How US elects its President
So is it one unmitigated mess or a scientific methodology that’s simply too arcane? For a first time observer, it certainly tends to get confusing.
The system of US Presidential Election is very different from the European (which has 3-4 variations) or the Indian one. In fact, the entire process of US election, whichever category it may be, is distinct from most prevalent systems around the world. There are three different races for office - The Congress, the Senate and the White House.
The US has dual system of elections for all three. The two parties that contest are the Democrats and the Republicans.
As far as the Presidential Elections are concerned, the candidates of the main parties are elected via a series of Primary or Caucus elections, after which they are chosen at the party’s national convention. All elections this far are between the candidates of the same party.
Each party has a predefined number of delegates per state. It may be noted that both parties have a different number of delegates in the same state. Candidates campaign for months ahead of the primaries/caucuses to fend off competition from opposition within the party.
The choices, for whom a registered voter can cast his ballot, are also varied. There are three types of primaries – Closed, Open and Blanket. In the Closed system, a registered voter can only participate in the election for the party with which he is affiliated. In the Open primary, a person can vote for his favourite candidate, even if he/she belongs to the other party. But the voter can participate in only one primary election. A less popular method is that of the Blanket system in which the registered voter can participate in both primaries.
In the primaries, on chosen dates, registered voters participate in choosing the candidate by voting through secret ballot, just as in a general election. The party then chooses the delegates or representatives favouring either of the main presidential hopefuls, who usually “pledge support” depending on the results at state caucuses and primaries. Each party has its own rules for awarding delegates. Some states divide them as proportion to the vote share won (Democrats usually follow this system), while others have a winner-take-all system.
In states that hold caucuses, each political party holds a meeting, where prospective delegates are identified as favourable to a specific candidate or uncommitted. After discussion and debate an informal vote is taken to determine which delegates should be chosen.
Electing Party Nominees
At the preliminary level, any number of candidates can file for nomination. Mostly a slew of high profile persons file for nominations but depending on the outcome of the initial primary results, they tend to drop out and endorse another still in the running. By the time the process ends, and it takes quite a few months, there are mostly just a couple of aspirants left per party.
The parties then hold a national convention to choose their final candidate. The person, who gets the support of a majority of delegates (50%+1), becomes the party’s nominee for the race to the White House.

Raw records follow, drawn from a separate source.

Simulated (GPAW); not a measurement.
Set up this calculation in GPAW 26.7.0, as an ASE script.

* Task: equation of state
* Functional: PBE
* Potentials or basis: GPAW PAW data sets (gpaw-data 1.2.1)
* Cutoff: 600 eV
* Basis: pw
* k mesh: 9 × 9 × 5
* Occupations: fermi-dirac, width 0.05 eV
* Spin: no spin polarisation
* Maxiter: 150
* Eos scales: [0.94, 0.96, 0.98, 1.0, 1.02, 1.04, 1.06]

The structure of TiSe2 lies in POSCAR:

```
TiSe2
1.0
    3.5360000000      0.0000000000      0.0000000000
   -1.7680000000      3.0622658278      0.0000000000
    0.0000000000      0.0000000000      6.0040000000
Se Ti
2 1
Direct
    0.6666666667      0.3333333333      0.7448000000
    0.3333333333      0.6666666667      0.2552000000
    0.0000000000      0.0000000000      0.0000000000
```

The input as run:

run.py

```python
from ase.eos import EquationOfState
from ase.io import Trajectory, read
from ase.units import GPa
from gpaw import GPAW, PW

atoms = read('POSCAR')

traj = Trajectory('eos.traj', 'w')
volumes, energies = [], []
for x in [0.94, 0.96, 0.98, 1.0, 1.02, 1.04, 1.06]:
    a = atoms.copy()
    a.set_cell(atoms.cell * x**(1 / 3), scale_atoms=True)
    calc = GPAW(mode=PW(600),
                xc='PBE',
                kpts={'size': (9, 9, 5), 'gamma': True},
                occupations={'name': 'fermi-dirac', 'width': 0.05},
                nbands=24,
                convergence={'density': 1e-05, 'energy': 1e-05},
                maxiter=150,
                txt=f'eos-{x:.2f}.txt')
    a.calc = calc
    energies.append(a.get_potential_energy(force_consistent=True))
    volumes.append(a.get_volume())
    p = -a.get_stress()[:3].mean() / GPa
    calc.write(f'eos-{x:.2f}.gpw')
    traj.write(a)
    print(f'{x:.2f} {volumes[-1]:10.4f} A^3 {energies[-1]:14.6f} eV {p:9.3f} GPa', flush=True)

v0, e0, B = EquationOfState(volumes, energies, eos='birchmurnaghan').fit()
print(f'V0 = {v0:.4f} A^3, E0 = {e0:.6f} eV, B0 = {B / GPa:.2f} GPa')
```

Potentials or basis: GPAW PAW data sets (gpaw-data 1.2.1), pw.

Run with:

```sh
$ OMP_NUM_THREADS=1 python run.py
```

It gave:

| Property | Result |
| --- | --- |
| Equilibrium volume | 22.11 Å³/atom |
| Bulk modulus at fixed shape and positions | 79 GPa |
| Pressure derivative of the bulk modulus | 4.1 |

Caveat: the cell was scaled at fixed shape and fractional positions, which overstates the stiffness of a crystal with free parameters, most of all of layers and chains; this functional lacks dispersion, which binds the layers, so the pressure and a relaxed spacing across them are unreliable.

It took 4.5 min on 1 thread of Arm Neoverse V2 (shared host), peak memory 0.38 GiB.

Once the candidates of the different parties are in the fray against each other, the system of Electoral College comes into play. Each state has a specific number of “electoral votes”, which is equal to the number of the Congressmen and Senators from the state.
Therefore the Electoral College = 538 is the add up of:
House of Representatives = 435
Senate = 100
District of Columbia = 3 (this state has no representative in either House of the American Congress)
On election day, Americans vote from among representatives of the main parties or Independents. But it is the name of the official candidate that appears on the ballot paper.
Whichever candidate wins the popular general vote from a state, gets all electoral votes of that state. It is for this reason that the candidate, who gets the majority popular vote, need not be elected the President.
Countdown to White House
After counting, the representatives of the successful candidate meet in their state capitals and vote for the main presidential candidates. These votes are sent to Washington where they are opened and counted.
Of the 538 electoral votes, a candidate must get at least 270 to become the President. In case no candidate manages the number, the vote goes to the House of Representatives.